Results From Last Week!
The "Con-Testants were:

"Con"-Testant #1
Another incident of road rage has landed a Jacksonville, Florida man behind bars. He was arrested for smashing his car into the side of another car that had five occupants. The enraged driver claimed that he became mad when the occupants, of the car he purposefully ran into, were laughing at him for picking his nose. They were making nose picking jesters along with the laughter. It was more than he could take, so he slammed into the side of their car.

After the crash, the enraged driver got out of his car with the intention of challenging the five occupants of the other car to a gun fight. However, the driver of the other car managed to drive away from the scene and call the police. The car of the enraged driver sustained more damage than the other car. It had a busted radiator and as a result, the driver was unable to continue his mad pursuit of the five intimidators.

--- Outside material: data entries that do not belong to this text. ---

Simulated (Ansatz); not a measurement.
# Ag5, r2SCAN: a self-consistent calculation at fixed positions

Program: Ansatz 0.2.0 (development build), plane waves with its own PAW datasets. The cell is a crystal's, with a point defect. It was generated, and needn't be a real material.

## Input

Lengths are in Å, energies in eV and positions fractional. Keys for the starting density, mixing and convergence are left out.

Police arrived at the scene of the crash where they arrested the man on various charges including assault with a deadly weapon. In this case, the car was the deadly weapon. No gun could be found and the arrested suspect admitted that he was bluffing when he challenged the occupants of the other car to a gun fight. He was lucky that none of the occupants of the other car had a gun. With his display of extreme rage, he could have been shot without much hesitation. Most people believe you when you tell them you have a gun and fear rules. In this case, the driver of the other car drove away as fast as he could because he believed the mad man was armed and ready to shoot.

"Con"-Testant #2
Two teenagers from Florida, ages 14 and 15, were recently arrested again for stealing a car. This was the 25th car these boys had stolen in less than a period of two years. Somehow the judge released them after charging them with larceny. They were given a court date but not held over. Guess what! The boys had no way to get home from the courthouse and didn't have money for cab fare or even a bus. So what did they do? You guessed it! They stole another car. Within less than an hour the boys crashed into a fence and were once again arrested for their crime. I guess they will never learn until the judge decides to throw the book at them!

"Con"-Testant #3
A group of drug traffickers devised what they thought was a fail safe method of smuggling marijuana into the United States, from Mexico, via El Paso Texas. They rigged a propane tanker truck so that all of it's valves released propane when checked by the border patrol. There was no reason the border patrol should discover the 6240 pounds of marijuana concealed inside the tanker. At least that's what they thought.

As ingenious as they were in rigging the inside of the tanker, they were dumb when it came to the outside portion of the truck. Part of the scheme to conceal the stash was to make the inspectors believe that the tanker belonged to a well known tanker company that specialized in the transport of propane. These drug traffickers did a professional job of painting the name of this company on the side of the truck... However, this was the fatal flaw in the entire plan. Why? Because these not so smart schemers made the mistake of misspelling the name of the well known propane gas company. It didn't take the border inspectors long to figure out that something smelled and it wasn't propane.

"Con"-Testant #1 received 10 total votes.
"Con"-Testant #2 received 12 total votes.
"Con"-Testant #3 received 50 total votes.
Grand Total.............. 72 ............

With 50 of the total 72 votes cast in last week's "Con-Test," I can easily say that #3 won by a landslide. The drug traffickers described in #3 were pretty ingenious when they devised a way to rig the inside of the tanker, but typical of most criminals, they always do something dumb to get them caught. Most of you, that voted, thought that the simple mistake of misspelling the name of the propane company branded these crooks as last week's dumbest of the dumb.

I agreed with most of you by correctly selecting last week's winner. My vote for #3 puts my personal record at 33 wins and 16 losses.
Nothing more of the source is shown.